Director: Federico Fellini
Writer: Federico Fellini, Tullio Pinelli, and Ennio Flaiano; Story by Michelangelo Antonioni, Federico Fellini, Tullio Pinelli
Cinematographer: Arturo Gallea
Producer: Luigi Rovere
by Jon Cvack
With a signature magical realism style that would carry on throughout most of Fellini's major works, it’s no surprise that his first film would contain the same elements. It was the director’s solo feature debut, having co-directed Variety Lights with Alberto Lattuada two years prior, and for a debut, it’s no wonder that Fellini would rocket to the top of world cinema. It’s a lean 86 minute film that cuts straight to the good stuff and doesn’t relent until the very last minute; full of all the memorable characters you’d expect from Fellini - even Giulietta Masina.
The story involves newlywed couple Wanda (Brunella Bovo) and Ivan (Leopold Trieste) who arrive in Rome to celebrate their honeymoon. Ivan’s family then comes arrives in town the next day in order to meet the new bride. Ivan is an anxious and high-strung man, clearly out of Wanda’s league and all them more anxious because of it. He likes to keep a tight control on things, planning out each day to the hour. Obsessed with “The White Sheik” soap opera photo story (think a comic book that uses actual photographs), specifically the title character. When The White Sheik arrives in town for the latest production, Wanda convinces Ivan to run her a bath, which she then ditches to go and try and meet her obsession.

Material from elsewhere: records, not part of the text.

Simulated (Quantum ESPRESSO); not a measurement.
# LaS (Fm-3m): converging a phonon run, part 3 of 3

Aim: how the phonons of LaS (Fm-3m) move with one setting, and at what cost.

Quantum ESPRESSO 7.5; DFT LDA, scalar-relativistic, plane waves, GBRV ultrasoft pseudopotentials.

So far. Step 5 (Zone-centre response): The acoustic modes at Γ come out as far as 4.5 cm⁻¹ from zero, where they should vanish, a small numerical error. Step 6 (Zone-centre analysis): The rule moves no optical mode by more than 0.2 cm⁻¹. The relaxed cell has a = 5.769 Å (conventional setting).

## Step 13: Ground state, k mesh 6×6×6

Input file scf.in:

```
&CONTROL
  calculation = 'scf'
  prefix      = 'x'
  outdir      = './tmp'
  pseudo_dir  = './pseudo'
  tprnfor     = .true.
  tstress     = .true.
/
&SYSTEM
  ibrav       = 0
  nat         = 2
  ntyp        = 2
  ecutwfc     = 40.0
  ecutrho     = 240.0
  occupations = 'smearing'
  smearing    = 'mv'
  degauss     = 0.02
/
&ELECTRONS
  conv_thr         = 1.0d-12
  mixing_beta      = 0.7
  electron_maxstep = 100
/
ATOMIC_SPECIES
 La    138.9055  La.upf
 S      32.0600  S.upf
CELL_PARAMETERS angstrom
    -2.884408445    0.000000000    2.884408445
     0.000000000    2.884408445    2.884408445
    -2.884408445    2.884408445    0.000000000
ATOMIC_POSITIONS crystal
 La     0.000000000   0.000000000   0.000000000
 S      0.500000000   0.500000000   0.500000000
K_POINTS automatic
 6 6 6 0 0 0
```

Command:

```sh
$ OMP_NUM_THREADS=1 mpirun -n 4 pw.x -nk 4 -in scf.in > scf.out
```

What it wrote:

Her journey is successful, as she’s taken away with the wild and magical production and they head to the beach in order to shoot the story’s latest installment. As Fellini does best, we get to watch as these fascinating characters operate behind the scenes, with their temperaments and colorful personalities creating chaos, shining in each and every moment. Eventually Wanda is able to meet The White Sheik (Alberto Sordi), discovering a towering and lecherous man who’s anxious to seduce his newfound superfan. Soon the two end up alone on a boat, where Wanda gets to see her celebrity crush as the scumbag he really is. She quickly leaves the production, begrimed and embarrassed, attempting to kill herself and ending up in a mental institution.
Meanwhile, Ivan does all he can to try and find her, finding a mistakenly suggestive letter to the “White Sheik”, ending up at the police who offer little help. His parents arrive the next day to meet the bride, forcing Ivan to create every excuse in the book in order to prevent embarrassment; made all the worse by his family’s piety and determination to see the pope before they leave.
Looking at the trivia, it turns out that Woody Allen’s recent 2012 To Rome With Love stole this exact plot line. The White Sheik is a perfect romantic comedy, offering all you’d want from the master, balancing irreverent humor with great heart. From the leads to the minute supporting roles, each character in White Sheik is memorable, with Leopoldo Trieste stealing the entire show; possessing a magnificent ability to play such a goofy role with such heart, as each new scene punches his personality up just a little bit more than before. It’s a funny and fast film.